For the placing of a crown of thorns upon His head, declared that it would come to pass that He would gather to Himself a holy people from those who were guilty. For people standing around in a circle are called a corona. But we, who before that we knew God were unjust, were thorns—that is, evil and guilty, not knowing what was good; Being taken, therefore, from briars and thorns, we surround the sacred head of God; for, being called by Himself, and spread around Him, we stand beside God, who is our Master and Teacher, and crown Him King of the world, and Lord of all the living.
But with reference to the cross, … some one may perchance say: Why, if He was God, and chose to die, did He not at least suffer by some honourable kind of death? Why was it by the cross especially?
First of all, because He, who had come in humility that He might bring assistance to the humble and men of low degree, and might hold out to all the hope of safety, was to suffer by that kind of punishment by which the humble and low usually suffer, that there might be no one at all who might not be able to imitate Him. In the next place, it was in order that His body might be kept unmutilated, since He must rise again from the dead on the third day.
Because it was necessary that He should be lifted up on it, and the passion of God become known to all nations. For since he who is suspended upon a cross is both conspicuous to all and higher than others, the cross was especially chosen, which might signify that He would be so conspicuous, and so raised on high, that all nations from the whole world should meet together at once to know and worship Him.

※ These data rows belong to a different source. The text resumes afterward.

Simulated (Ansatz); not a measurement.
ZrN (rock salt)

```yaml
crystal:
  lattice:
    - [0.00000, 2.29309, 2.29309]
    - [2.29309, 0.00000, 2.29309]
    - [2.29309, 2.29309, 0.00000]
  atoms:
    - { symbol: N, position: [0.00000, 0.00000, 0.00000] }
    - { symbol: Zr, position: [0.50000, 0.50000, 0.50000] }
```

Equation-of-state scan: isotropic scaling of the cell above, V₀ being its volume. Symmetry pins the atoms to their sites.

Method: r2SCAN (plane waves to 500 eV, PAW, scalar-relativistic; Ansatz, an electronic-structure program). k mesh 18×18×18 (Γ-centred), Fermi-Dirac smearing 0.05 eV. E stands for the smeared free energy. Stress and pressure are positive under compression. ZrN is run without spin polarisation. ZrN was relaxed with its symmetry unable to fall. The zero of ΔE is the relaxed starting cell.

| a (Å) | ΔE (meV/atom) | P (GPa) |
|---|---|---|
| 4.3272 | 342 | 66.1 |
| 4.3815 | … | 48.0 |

No nation is so uncivilized, no region so remote, to which either His passion or the height of His majesty would be unknown. Therefore in His suffering He stretched forth His hands and measured out the world, that even then He might show that a great multitude, collected together out of all languages and tribes, from the rising of the sun even to his setting, was about to come under His wings, and to receive on their foreheads that great and lofty sign [i.e. the sign of the cross used in baptism].
And the Jews even now exhibit a figure of this transaction when they mark their thresholds with the blood of a lamb… For the forehead is the top of the threshold in man, and the wood sprinkled with blood is the emblem of the cross. Lastly, the slaying of the lamb by those very persons who perform it is called the paschal feast, from the word “paschein,” because it is a figure of the passion, which God, foreknowing the future, delivered by Moses to be celebrated by His people.